Fourier Features in Neural Networks

Sinusoidal Positional Encodings

The transformer architecture uses Fourier-inspired positional encodings:

$PE(pos, 2i) = \sin\!\left(\frac{pos}{10000^{2i/d}}\right)$

$PE(pos, 2i+1) = \cos\!\left(\frac{pos}{10000^{2i/d}}\right)$

where $pos$ is the position and $i$ is the dimension index. Each dimension uses a different frequency.

def sinusoidal_positional_encoding(
    seq_len: int,
    d_model: int,
    base: float = 10000.0
) -> np.ndarray:
    """
    Transformer sinusoidal positional encoding (Vaswani et al., 2017).

    Design choices explained via Fourier:
    1. Different frequencies for different dimensions → unique position fingerprint
    2. sin/cos pair → model can learn relative positions via rotation
       (PE(pos+k) is a linear function of PE(pos))
    3. base=10000 → frequencies range from 1 (low dim) to 1/10000 (high dim)
       - covers sequence lengths from 1 to ~10000 tokens

    The key property: for any offset k, there exists a fixed linear transformation
    M_k such that PE(pos+k) = M_k @ PE(pos). This lets the model attend
    to relative positions.
    """
    positions = np.arange(seq_len)[:, np.newaxis]  # (seq_len, 1)
    dims = np.arange(d_model)[np.newaxis, :]        # (1, d_model)

    # Dimension frequencies: 1/base^(2i/d_model)
    freqs = 1.0 / (base ** (2 * (dims // 2) / d_model))  # (1, d_model)

    angles = positions * freqs  # (seq_len, d_model)

    # Apply sin to even dims, cos to odd dims
    pe = np.zeros((seq_len, d_model))
    pe[:, 0::2] = np.sin(angles[:, 0::2])  # even: sin
    pe[:, 1::2] = np.cos(angles[:, 1::2])  # odd: cos

    return pe

pe = sinusoidal_positional_encoding(seq_len=100, d_model=64)
print(f"Positional encoding shape: {pe.shape}")

# Verify the relative position property
# For d=2 (one sin/cos pair): PE(pos+k) = R(k) @ PE(pos) where R is rotation matrix
d = 2
freq = 1.0  # for simplest case

def pe_2d(pos, freq=1.0):
    return np.array([np.sin(freq * pos), np.cos(freq * pos)])

pos, k = 10, 5
pe_pos   = pe_2d(pos)
pe_pos_k = pe_2d(pos + k)

# The rotation matrix
theta = freq * k
R = np.array([[np.cos(theta), -np.sin(theta)],
              [np.sin(theta),  np.cos(theta)]])

pe_rotated = R @ pe_pos
print(f"\nRelative position property:")
print(f"PE(pos+k):          {pe_pos_k}")
print(f"R(k) @ PE(pos):     {pe_rotated}")
print(f"Max error: {np.max(np.abs(pe_pos_k - pe_rotated)):.2e}")
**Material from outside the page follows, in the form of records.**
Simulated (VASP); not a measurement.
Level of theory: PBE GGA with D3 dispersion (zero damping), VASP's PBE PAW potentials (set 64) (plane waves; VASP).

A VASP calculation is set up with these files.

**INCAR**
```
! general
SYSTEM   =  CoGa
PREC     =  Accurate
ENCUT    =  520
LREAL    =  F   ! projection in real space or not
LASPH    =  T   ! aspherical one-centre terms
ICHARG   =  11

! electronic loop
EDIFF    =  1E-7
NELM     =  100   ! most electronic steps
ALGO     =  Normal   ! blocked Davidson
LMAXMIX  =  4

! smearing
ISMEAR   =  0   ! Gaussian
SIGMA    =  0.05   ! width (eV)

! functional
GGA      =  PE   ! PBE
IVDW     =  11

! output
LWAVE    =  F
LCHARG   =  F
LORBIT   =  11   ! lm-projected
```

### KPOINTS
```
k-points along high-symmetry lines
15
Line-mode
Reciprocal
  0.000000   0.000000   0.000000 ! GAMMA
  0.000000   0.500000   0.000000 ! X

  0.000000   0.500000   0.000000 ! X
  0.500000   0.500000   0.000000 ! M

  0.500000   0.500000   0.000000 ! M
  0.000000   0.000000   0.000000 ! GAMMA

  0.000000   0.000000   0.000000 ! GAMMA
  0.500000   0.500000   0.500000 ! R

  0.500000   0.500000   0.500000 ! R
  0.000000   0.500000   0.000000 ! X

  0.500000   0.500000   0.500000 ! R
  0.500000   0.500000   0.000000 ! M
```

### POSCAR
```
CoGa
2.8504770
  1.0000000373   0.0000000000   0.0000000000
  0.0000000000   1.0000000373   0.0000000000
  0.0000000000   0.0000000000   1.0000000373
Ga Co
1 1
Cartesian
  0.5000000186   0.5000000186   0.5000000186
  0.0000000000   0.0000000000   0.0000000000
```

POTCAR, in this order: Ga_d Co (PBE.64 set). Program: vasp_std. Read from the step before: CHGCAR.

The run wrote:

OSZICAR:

Fourier Features for Tabular and Time Series ML

def fourier_date_features(
    timestamps: np.ndarray,
    periods: list[float] = None
) -> np.ndarray:
    """
    Encode cyclical time features using Fourier pairs.

    Instead of: hour=23, hour=0 (treated as far apart by models)
    Use: sin(2π*hour/24), cos(2π*hour/24) (wraps correctly)

    This gives neural networks a continuous, periodic representation
    of time-of-day, day-of-week, month-of-year, etc.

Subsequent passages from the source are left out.